Every business before its establishment comes across a lot of challenges to deal with. It often appoints a business consultant to guide them through the pros and cons of the market trend and its impact on their business. It is important for a business to figure out every aspect that can impact its business beforehand. This is a calculative risk. Presales helps in analyzing each and every aspect and helps deal with a lot of challenges. One such important factor that needs to be considered about the target company is its ‘Goodwill’ before initiating any business transactions with the target company. To minimize the chances of default of payment, knowing the goodwill of the company is crucial. This helps in framing robust debt recovery policies.
In this article we will elaborately discuss about the goodwill of the company and how it can benefit in framing debt recovery policies.
What is Goodwill of a Company?
Goodwill is an intangible asset which represents non-physical items that add to a company’s value but cannot be easily identified or valued. Although they cannot easily be calculated, intangible assets significantly contribute to a company’s success and value.
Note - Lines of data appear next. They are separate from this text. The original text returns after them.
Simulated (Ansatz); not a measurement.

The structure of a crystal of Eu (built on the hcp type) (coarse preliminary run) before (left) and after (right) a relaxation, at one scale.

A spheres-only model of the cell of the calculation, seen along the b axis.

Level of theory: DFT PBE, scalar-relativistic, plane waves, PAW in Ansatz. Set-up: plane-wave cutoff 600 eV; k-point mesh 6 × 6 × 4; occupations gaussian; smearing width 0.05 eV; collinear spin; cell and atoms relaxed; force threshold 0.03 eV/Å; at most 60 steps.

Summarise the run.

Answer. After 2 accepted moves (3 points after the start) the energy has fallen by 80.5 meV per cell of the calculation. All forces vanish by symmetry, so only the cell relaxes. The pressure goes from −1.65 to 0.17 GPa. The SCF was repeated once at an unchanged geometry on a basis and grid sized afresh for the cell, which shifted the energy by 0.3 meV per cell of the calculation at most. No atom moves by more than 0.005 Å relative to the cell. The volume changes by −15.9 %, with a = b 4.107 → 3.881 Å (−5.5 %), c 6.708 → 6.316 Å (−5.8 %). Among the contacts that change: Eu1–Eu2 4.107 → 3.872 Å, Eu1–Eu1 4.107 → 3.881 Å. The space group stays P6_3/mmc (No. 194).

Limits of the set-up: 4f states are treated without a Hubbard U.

“The goodwill of a business is the whole advantage of the reputation and connection with customers together with the circumstances, whether of habit or otherwise, which tend to make that connection permanent. It represents in connection with any business or business product the value of the attraction to the customers which the name and reputation possesses.”- Halsbury’s Laws of England (4th edition, Vol. 35)
How to determine the Goodwill of a company?
Goodwill of a company can be determined by the following ways mentioned below:
- Some companies mention the value of their intangible assets in the balance sheet of the company as goodwill.
- One can conduct an informal investigation or survey to find out the credibility of the target company from their clients.
- One can keep themselves updated with the Fortune India 500 lists and rankings.
- One can keep themselves updated with business magazines and economics times newspapers.
- From the legal status of the company whether it is functioning in a sound legal state or not. Whether any litigation is pending or not.
How is goodwill beneficial for debt recovery management?
Goodwill being an intangible asset of a company cannot be calculated, but it is one essential factor of the business sector. Greater the reputation of the company in the market, better will be its services or products whatsoever. When dealing with any business, it is important to anticipate any chances of default from their end. The target company may intentionally or unintentionally fail to pay you after purchasing products on credit or taking services from you. Often fraudulent companies deny to make payment and the creditor keeps on chasing them for recovery. This starts to reflect in the balance sheet of the creditor as bad debts. To prevent oneself from such unnecessary chasing and bad debts, having measures to deal with it beforehand acts beneficial. Hence goodwill is an important factor in framing debt recovery policies safeguarding the company from future possible defaults.
Presales market research is beneficial to any business. Though all the contingencies cannot be mitigated but most of them can be tackled if your business has policies that is foolproof and ready to deal with the uncertain challenges that may surface anytime during the business period. Having knowledge about your customers is an advantage and it certainly helps in taking quick decisions for establishing business relations. Debt recovery management is not a very huge task but an important factor as the money earned by any business is hard earned and ensuring it does not go into loss, robust policies are crucial.